I'm reading the excellent book Introduction to Feature Engineering... (Kuhn & Johnson) and am confused by the example with the Ames housing data showing how to use Two-Stage modeling when building models with interactions (that have lots of base variables).
High level, I understand the idea as:
- Identify which base predictors are important (e.g. by identifying predictors remaining after using lasso regression)

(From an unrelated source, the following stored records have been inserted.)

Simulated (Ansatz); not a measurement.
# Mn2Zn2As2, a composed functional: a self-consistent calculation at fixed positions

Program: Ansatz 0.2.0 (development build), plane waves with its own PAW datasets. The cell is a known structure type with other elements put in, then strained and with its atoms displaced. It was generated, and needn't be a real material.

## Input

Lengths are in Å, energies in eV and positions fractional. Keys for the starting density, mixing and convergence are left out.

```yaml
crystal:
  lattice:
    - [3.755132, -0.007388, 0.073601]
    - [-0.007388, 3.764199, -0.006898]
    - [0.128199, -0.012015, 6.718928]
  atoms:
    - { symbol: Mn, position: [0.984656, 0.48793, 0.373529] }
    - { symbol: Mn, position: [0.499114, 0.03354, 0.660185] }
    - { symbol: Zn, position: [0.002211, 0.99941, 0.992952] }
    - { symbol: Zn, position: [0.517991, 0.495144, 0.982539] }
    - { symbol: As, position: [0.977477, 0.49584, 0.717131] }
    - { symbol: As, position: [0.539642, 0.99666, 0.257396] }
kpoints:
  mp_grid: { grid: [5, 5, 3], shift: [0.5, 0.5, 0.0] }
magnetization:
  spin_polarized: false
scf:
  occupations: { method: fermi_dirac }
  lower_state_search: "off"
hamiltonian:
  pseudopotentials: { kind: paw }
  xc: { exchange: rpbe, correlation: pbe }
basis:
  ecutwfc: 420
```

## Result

- Create all pairwise interactions from selected variables
- Input base predictors and interactions into another model that will again do variable selection (e.g. lasso) to get final model
What I am confused by is how the modeling of the error in the 2nd model building stage (as described at the top of the example) fits into the
ames modeling example. Was this just an explanatory note -- as it seems like in both step 1 and 3 when the models are being built it would just have a target of
Sale_Price in both cases, rather than
Sale_Price in the former and
Error in the latter, correct?
ames data say we are predicting
Sale_Price and have 6 initial variables
Sale_Price ~ Bldg_Type + Neighborhood + Year_Built + Gr_Liv_Area + Lot_Area+ Year_Sold
Build lasso model with 6 base variables as input. Say lasso selects 3 variables
Create interactions (based on strong hereditary principle
Step 3 (HERE's WHERE I'M CONFUSED):
Build a new lasso model using selected main effects and corresponding interactions with target of
Sale_Price? I.e. model:
Sale_Price ~ Bldg_Type + Neighborhood + Year_Built + Gr_Liv_Area + Lot_Area+ Year_Sold + Year_Built*Year_Sold + Year_Sold*Lot_Area + Year_Built*Lot_Area
(This seems to be what is done in the [code])(https://github.com/topepo/FES/blob/master/07_Detecting_Interaction_Effects/7_04_The_Brute-Force_Approach_to_Identifying_Predictive_Interactions/ames_glmnet.R)
OR is there a step where the resulting interaction terms are modeled against the error, per the opening example of this section and the comment at the bottom about using modeling error in the classification context. E.g.
error_mod1 = Sale_Price - pred_mod1
Build lasso regression for:
error_mod1 ~ Year_Built*Year_Sold + Year_Sold*Lot_Area + Year_Built*Lot_Area
... and then follow-up step...?
My guess is the former is correct, though just wanted to make sure?
P.s. let me know of the github page for the book (or other location) would be a better place to post this question.